Pope John died when, just before the Profumo scandal burst, news was in short supply. Especially the juicy ‘human interest’ sort of news on which the popular press thrives. On thin rations, the papers made the most of the drawn out death agonies. Some of the headlines were almost ghoulish.
This gave us a peep at one of the nastiest sides of capitalism—the side which works for a profit out of human suffering, even when it is the suffering of one of the great upholders of property society.

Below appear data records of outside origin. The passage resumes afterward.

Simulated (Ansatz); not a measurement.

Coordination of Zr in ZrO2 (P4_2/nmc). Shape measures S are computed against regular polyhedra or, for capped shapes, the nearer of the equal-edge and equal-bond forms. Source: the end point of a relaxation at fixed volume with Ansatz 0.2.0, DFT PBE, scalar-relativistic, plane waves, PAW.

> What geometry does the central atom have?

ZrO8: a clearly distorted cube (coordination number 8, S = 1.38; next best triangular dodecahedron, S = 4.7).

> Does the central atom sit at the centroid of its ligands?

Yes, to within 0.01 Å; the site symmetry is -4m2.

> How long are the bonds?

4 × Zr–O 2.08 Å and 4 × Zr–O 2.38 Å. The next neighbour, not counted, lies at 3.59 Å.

Not only reporters rushed to say nice things about John XXIII. Bertrand Russell, a professed non-believer, echoed the popular estimation of the dead Pontiff as a man of peace:
‘The Pope used his office and his energy to bring peace and to oppose policies which lead to war and mass murder. His encyclical is a magnificent statement of the deepest wishes and hopes of all men of decency … I mourn his death.’
There is, indeed, some rather tenuous evidence that the dead Pope was prepared to act as some sort of a go-between in a new world carve-up by the United States and Russia. This is the soil of diplomatic dabbling which often qualifies all sorts of people for the description of ‘peace loving.’
But this holds good only in peacetime. We know that, just like his predecessors, the Pope would have done nothing to oppose a future war and that in such a war there could well be Catholics in both sides, killing each other.
Thus does capitalism make warriors of them all.
In any case, modern war has nothing to do with a supposed lack of men of peace among the world's leaders. Capitalism itself causes war and the leaders always go along on the tide of destruction.
And let all peace lovers remember that capitalism has always done well out of the servile ignorance of the religious, and especially of the Church of which John XXIII was so briefly the Vicar Supreme.